Published to accompany the exhibitions of the same name held at the Asian Museum of Art, San Francisco; and at the San Francisco Museum of Modern Art, June-September 2014.
What does it mean to be gorgeous? This art book—as its cover, evocative of a popular fashion magazine, suggests—offers a provocative and entertaining approach to this question. It accompanies an exhibition of works from SFMOMA and the Asian Art Museum in stimulating new contexts. The goal is not a comparison of East and West but rather a collaborative venture into beauty at its extreme: the grotesque, the sad, the scary, the awe-inspiring, the comical. The artworks encourage readers to form their own responses to the question "What is gorgeous?"

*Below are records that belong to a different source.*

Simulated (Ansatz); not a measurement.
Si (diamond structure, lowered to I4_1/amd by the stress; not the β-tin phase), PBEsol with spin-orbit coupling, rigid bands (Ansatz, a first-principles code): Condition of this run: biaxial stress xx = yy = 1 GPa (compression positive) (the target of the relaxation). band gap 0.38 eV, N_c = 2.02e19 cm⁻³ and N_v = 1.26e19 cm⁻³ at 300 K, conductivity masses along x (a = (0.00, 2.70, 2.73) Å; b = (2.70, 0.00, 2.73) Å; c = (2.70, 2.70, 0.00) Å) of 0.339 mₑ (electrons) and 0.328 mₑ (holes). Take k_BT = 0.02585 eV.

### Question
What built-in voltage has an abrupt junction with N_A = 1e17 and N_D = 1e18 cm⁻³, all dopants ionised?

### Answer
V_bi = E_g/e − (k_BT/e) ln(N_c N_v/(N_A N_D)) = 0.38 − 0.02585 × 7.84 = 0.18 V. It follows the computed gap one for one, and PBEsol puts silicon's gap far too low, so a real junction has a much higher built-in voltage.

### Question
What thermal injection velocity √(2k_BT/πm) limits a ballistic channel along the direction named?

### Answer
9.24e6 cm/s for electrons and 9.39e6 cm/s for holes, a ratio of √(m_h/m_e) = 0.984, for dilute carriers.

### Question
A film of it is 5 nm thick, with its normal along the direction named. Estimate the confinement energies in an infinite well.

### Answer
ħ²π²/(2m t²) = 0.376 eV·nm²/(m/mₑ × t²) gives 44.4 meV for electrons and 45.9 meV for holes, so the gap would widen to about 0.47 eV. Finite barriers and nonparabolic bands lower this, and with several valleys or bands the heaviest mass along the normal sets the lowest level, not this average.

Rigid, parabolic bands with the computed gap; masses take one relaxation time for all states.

Highlights include works by Marcel Duchamp, Jeff Koons, Marilyn Minter, Joan Miro', Meret Oppenheim, Ellsworth Kelly, and Pablo Picasso. Alongside are a 1000-year-old Indian sculpture of Durga victorious over the buffalo demon, a gilded and jeweled Burmese Buddhist alms bowl, 17th-century Japanese screens of Mt. Fuji and the beach at Miho by Kano Tan'yu, a decorated 16th-century Persian Koran, and many other exceptional works—startling and sometimes unsettling objects that cause us to reexamine our notions of the beautiful.
Allison Harding and Forrest McGill of the Asian Art Museum curated the exhibition, in association with Janet Bishop, curator of painting and sculpture, and Caitlin Haskell, assistant curator of painting and sculpture, at SFMOMA. This book includes contributions from each of them, along with lively original contributions from Lawrence Weschler, New Yorker contributor and author of, among others, Uncanny Valley: Adventures in the Narrative, and Christy Wampole, New York Times contributor and assistant professor of French at Princeton University.